For plenty of people, a park populated by thousands of flying insects sounds more like a nightmare than a fun day out. But the concept becomes more appealing when it’s revealed that those bugs are all fireflies, whose bioluminescent properties make for a stunning visual display. The city of Wuhan in China’s Hubei province boasts such a firefly-themed park. At East Lake Peony Garden, visitors are invited to get up close and personal with thousands of the light-up creatures.

To make the existence of such a park possible, organizers imported 10,000 fireflies from neighboring Jiangxi province. Once the esteemed guests arrived, they were distributed among five distinct areas: a “zero-distance contact zone,” an observation zone, a flying zone, a larval breeding zone, and a “science popularization” area. The park also hosts specialized activities like dinosaur exhibits, camping festivals, family-friendly walks, and wilderness training programs for children—all amid the nighttime glow of the fireflies (or lightning bugs, if you prefer).

Due to fireflies’ need to hibernate in their larval stage during the winter months, their presence has to be a seasonal one. Wuhan’s firefly park opened for the first time this past May, with a crowd of approximately 5000 eager visitors hoping for a light show.
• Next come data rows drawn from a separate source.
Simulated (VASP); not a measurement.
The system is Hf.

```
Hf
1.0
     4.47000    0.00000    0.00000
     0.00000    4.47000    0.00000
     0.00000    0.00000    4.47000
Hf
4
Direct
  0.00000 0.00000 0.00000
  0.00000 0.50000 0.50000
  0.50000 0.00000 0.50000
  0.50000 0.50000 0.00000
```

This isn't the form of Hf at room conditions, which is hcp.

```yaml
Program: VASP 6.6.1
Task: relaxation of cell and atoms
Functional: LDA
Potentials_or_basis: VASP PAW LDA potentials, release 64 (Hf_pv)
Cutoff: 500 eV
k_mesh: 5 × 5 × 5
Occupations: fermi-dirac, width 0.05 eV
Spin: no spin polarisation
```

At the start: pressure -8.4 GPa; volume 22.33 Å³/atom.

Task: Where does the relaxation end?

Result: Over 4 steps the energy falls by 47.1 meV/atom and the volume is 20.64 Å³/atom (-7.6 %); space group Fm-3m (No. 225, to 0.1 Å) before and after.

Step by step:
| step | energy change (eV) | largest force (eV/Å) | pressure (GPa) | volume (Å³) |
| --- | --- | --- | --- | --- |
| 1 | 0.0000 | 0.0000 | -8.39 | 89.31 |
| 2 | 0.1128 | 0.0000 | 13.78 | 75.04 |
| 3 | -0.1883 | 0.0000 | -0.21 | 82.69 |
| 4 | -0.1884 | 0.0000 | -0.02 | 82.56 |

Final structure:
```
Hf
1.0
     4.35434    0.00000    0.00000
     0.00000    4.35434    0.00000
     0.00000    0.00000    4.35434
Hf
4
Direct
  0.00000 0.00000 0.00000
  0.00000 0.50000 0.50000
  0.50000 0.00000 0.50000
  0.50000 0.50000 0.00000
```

Chinese residents in particular might be drawn to the firefly park to see a natural experience that has grown increasingly rare over the years, as air pollution and environmental changes have caused the insect population to diminish. This appreciation, however, might have dire consequences for the fireflies themselves. Conservationists claim that any firefly attractions that rely on insects caught in the wild and transported to a habitat other than their own may lead to species endangerment. The harsh artificial lights and loud noises of human civilization can upset the firefly population, not to mention the potential harm done by visitors attempting to surreptitiously catch themselves a souvenir. As with so much of nature’s beauty, fireflies might be another thing best observed in the wild.